A Boeing air taxi prototype crashed last month. That might be a good thing.

The flying machine had no one on board.

boeing
An air taxi from Boeing and Aurora Flight Sciences on its first flight in January.Boeing

In the future, there is a chance that you’ll be able to catch a ride on a small flying machine around a city. Uber, for one, has a vision in which ride-hailing options expand to the skies, through its Elevate project. The craft in scenarios like this one aren’t airplanes, nor are they helicopters; they’re a new category of machine that is typically electric-powered, small, and relies on multiple motors and propellers to give it lift and thrust. Discourse regarding these new vehicles frequently touches on what they’ll be like to ride in—and how safe they’ll be.

One of these flying taxi prototypes took off for the first time in January. The machine, called the PAV—passenger air vehicle—is a project of Boeing and its subsidiary, Aurora Flight Sciences. On June 4, during an uncrewed test, the vehicle crashed, and an investigation by the NTSB is ongoing.

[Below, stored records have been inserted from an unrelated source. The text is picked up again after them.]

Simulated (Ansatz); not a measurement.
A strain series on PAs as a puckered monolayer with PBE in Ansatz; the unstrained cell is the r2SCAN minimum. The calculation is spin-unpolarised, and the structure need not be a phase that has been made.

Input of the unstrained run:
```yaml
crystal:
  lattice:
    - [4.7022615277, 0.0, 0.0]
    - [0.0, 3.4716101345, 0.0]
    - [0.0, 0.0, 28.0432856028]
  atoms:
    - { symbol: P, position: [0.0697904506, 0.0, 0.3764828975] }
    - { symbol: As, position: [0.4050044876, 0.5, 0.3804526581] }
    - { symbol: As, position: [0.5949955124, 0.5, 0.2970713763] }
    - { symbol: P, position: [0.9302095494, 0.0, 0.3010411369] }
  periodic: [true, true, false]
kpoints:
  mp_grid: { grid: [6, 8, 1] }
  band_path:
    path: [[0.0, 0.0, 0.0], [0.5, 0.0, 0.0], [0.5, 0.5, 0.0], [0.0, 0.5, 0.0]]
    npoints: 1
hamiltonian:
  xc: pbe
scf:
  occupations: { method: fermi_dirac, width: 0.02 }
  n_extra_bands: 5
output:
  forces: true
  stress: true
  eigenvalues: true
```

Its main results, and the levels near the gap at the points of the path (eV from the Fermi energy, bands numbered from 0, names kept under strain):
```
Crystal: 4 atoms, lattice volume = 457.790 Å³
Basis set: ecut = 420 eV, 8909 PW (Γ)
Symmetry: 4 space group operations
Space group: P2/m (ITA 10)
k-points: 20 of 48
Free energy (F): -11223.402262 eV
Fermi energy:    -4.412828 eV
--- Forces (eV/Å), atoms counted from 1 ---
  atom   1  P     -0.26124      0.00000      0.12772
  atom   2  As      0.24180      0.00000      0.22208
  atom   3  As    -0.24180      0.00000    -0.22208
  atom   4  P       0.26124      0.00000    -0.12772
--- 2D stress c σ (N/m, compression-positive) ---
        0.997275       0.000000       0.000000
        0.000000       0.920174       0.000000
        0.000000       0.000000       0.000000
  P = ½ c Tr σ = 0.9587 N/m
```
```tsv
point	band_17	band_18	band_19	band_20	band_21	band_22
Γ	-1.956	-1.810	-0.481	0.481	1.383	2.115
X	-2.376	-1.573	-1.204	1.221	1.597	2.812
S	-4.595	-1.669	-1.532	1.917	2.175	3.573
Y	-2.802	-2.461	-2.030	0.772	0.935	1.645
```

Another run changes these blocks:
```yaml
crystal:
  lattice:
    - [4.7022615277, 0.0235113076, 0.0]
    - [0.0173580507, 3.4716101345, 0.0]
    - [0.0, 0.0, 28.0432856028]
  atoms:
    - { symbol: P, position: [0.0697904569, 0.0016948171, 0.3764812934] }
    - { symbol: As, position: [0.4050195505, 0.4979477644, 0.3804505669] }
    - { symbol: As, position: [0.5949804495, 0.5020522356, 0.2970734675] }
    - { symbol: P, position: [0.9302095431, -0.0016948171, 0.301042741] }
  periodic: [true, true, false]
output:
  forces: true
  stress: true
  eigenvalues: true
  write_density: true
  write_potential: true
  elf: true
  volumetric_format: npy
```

The news was first reported by aviation-focused outlets such as Aviation Week following an Uber Elevate conference in June. During a test flight, one of the propellers, which give the craft the ability to take off and land vertically, failed. Once that occurred, the experimental vehicle "came straight down," Steve Nordlund, a Boeing vice president, told Aviation Week.

The air taxi relies on a total of eight propellers, powered by electric motors, to give it lift; another propeller in the back, known as a pusher and designed to give it forward speed, wasn’t in use. The craft was around 20 feet off the ground at the time of the incident, according to Aviation Week, and the damage was reportedly not as bad as Boeing or Aurora thought it would be. (Without public photographs of the incident, it is hard to know what the physical impact of the crash on the machine was.)

Reached by email, a spokesperson for Aurora commented that because the accident involved an active investigation, they couldn’t currently provide any further information.

Any incident involving an air vehicle designed to carry people—Aurora is working on versions of this vehicle that can transport either two or four passengers, and craft like these are designed for urban areas—is concerning, and the minor incident comes at a bad time for Boeing, as it works on a software update for its grounded fleet of 737 MAX aircraft following two catastrophic airliner accidents that killed 346 people.

But it's worth remembering that this sector of the industry represents a new frontier in aviation, and that the Boeing-Aurora air taxi is still a prototype. "I'm not surprised, because accidents happen during flight tests," says William Crossley, the head of Purdue University's School of Aeronautics and Astronautics. And the goal of the post-accident process is to figure out what went wrong, learn from it, and make corrections.

Craft like these are generally known as VTOLs—that stands for “vertical take-off and landing.” (Sometimes it’s written as eVTOL, for “electric.”) Because these vehicles typically have multiple electric motors, they have built-in redundancy. If one fails, the others should keep the vehicle aloft, but that wasn’t the case in this incident. However, the redundancy aspect may have not been engaged or ready for this Aurora test—according to Aviation Week, Nordlund commented that “right now we are not focused on that.” One motor conking out on a multi-engine aircraft that’s fully operational should not cause it to crash.

Aircraft accidents spur experts to learn lessons about what happened, and the ideal time for an incident to happen is during early testing, with no one on board.

Uber is partnering with companies such as Aurora, Bell, and Jaunt on its Uber Elevate system, but did not reply to requests from Popular Science for a statement on the crash.

On a broader note, the industry is still trying to determine the best design, or designs, for electric aircraft that will make short hops around cities—they're radically different from a tube-and-wing jet you'd take on a long journey, and they're distinct from a traditional helicopter with a big top rotor and a vertical one on its tail, too. One craft from a company called Lilium uses rotating ducted fans attached to its wings to let it take off, land, and cruise; another concept from Jaunt looks like a helicopter with wings.

“I don’t think we, the community, know exactly what the best aircraft is going to be for this mission,” Crossley adds. “We don’t know exactly what it should look like.”